Repetitive gun control debate meaningless without action

In response to the Umpqua Community College shootings in Oregon, politicians are debating gun control legislation—again.

Seemingly every time gun violence occurs in America, politicians buckle-down and debate about gun control. For a few weeks, one side of the debate urges for stricter gun regulations while another side cites their right to bear arms. Every time this happens, we believe it’s finally the chance to make change. Then the debate blows over until gun violence occurs again.

This cycle of debate and inaction has gone on for a long time. Gun violence—especially gun violence in schools—evokes emotion from us as a country. We believe each new, gruesome act of violence will motivate us to solve our problems. Instead, we get stuck in the cycle.

This cycle occurs because our country—and government—is so divided on how to react. It is difficult to pass significant gun control legislation when many Americans perceive the Second Amendment as an obstacle to any measure of gun regulation—and when the National Rifle Association holds a lot of power over members of the United States Congress. The argument for addressing mental illness as a cause of gun violence is usually met with debate as well.

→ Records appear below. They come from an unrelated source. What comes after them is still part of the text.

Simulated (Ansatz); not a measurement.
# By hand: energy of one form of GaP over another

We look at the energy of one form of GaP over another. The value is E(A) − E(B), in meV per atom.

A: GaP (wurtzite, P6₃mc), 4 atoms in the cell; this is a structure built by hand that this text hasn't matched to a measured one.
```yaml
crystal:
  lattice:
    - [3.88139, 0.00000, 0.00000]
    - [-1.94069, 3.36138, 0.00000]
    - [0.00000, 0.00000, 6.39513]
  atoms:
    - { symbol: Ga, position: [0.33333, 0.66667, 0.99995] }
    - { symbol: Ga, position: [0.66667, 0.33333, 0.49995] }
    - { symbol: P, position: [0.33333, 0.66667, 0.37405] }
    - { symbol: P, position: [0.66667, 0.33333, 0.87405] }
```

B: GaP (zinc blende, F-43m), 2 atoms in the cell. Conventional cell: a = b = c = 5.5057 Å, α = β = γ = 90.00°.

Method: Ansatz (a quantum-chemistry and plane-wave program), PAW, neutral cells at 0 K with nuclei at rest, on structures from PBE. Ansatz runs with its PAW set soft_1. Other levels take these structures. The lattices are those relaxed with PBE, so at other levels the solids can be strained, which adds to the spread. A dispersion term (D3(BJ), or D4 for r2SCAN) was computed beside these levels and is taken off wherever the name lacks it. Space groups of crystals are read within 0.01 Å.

We will not be able to end gun violence if we continue with this cycle of inaction. We won’t know for sure if strict gun control is the best solution or if addressing mental illness is the best solution—but we won’t know until we try something. The powers that be in America do not really enjoy compromising with each other, but our disagreements cannot just lead to stagnation while students across the country continue to be terrified to go to school.

It is crucial to address gun violence democratically. But we’ve heard each side of the debate many times already. Politicians need to speak less about their stance on the issue and actually do more about it. So far it seems—in the aftermath of the Oregon shooting—we have fallen into the cycle again.

With increased anonymous threats to schools and consequent fear from students, faculty and parents, we are running out of time to take action before mass gun violence at a school occurs again.